You and Michael harmonise a lot more on this album than you have done in the past. Did you learn anything new about how you could blend your voices together that maybe you hadn’t realised before? 

We learned from each other. Our voices are similar anyway, but it changes the way you sing when you sing with somebody else a lot. You meet in the middle. But the Simon & Garfunkel influence made us want to sing on the same mic. Getting obsessed watching performances of them and knowing the way they did it. We tried that on a number of songs, some we recorded separately, some on the same mic.

I can tell you who wrote what song and that will give you some idea of who is singing, but when it comes to harmonies there were a lot. Ghosts Run Free is my song but we’re both singing pretty much the whole time, because the chorus is where I’m singing but Michael sings the bridge. We did that a lot because we wanted that unified sound. We didn’t necessarily want people to think ‘Now we’ve got a Michael song, now we have a Brian song.’ We wanted it to really be a complete album.  

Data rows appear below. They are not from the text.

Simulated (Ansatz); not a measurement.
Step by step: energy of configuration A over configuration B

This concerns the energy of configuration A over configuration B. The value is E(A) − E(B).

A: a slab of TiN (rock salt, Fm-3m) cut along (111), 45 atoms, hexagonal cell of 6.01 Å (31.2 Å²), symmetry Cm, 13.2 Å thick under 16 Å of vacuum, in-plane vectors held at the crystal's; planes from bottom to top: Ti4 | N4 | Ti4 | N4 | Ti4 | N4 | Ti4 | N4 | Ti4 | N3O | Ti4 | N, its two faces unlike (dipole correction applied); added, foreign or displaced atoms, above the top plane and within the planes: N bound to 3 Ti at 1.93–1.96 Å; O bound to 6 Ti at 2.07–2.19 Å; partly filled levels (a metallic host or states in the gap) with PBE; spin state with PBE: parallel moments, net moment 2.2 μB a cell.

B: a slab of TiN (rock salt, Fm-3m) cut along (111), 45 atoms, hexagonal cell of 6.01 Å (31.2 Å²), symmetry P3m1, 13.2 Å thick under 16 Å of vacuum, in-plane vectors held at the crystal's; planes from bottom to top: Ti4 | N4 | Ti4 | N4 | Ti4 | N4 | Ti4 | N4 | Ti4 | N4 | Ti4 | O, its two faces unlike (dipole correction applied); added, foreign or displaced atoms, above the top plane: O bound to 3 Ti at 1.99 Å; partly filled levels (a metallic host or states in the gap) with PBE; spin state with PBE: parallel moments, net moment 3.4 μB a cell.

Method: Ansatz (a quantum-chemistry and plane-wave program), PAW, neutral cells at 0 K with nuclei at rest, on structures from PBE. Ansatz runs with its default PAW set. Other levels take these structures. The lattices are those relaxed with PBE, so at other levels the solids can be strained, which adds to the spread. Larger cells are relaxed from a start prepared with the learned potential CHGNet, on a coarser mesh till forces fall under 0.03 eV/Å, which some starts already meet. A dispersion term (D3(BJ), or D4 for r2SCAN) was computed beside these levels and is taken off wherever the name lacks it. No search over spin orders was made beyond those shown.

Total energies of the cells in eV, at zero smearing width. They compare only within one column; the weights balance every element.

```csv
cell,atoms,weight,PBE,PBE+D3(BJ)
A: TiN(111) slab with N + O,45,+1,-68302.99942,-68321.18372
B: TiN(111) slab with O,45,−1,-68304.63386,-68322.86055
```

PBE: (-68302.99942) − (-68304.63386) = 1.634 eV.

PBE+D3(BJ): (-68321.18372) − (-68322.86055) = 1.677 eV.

The Lemon Twigs are embarking on a UK tour later this month. How are you integrating these intimate new songs in to your set while maintaining a good momentum and energy? 

It’s been pretty easy because the group we’ve been playing with are so good. They’re bringing their own energy to it in a way that’s made the songs come together more. They have a real talent for playing this kind of music, playing our parts and keep getting better at them. So it’s a Beach Boys philosophy of getting the arrangements as perfect as the CD and then trying to get it right every night. You have to stay really focused to do that. How would I say it’s different? It’s like we’ve taken some of the songs from our last record and maybe given them a feel of the more energetic songs on this record like In My Head and Ghosts Run Free. Translating them to 12 string, incorporating more harmonies, and it’s been really fun so far.    

Finally, I imagine you’ve already got plenty of ideas where to go from here, and already have more albums ready to roll, so what twists and turns might be coming next?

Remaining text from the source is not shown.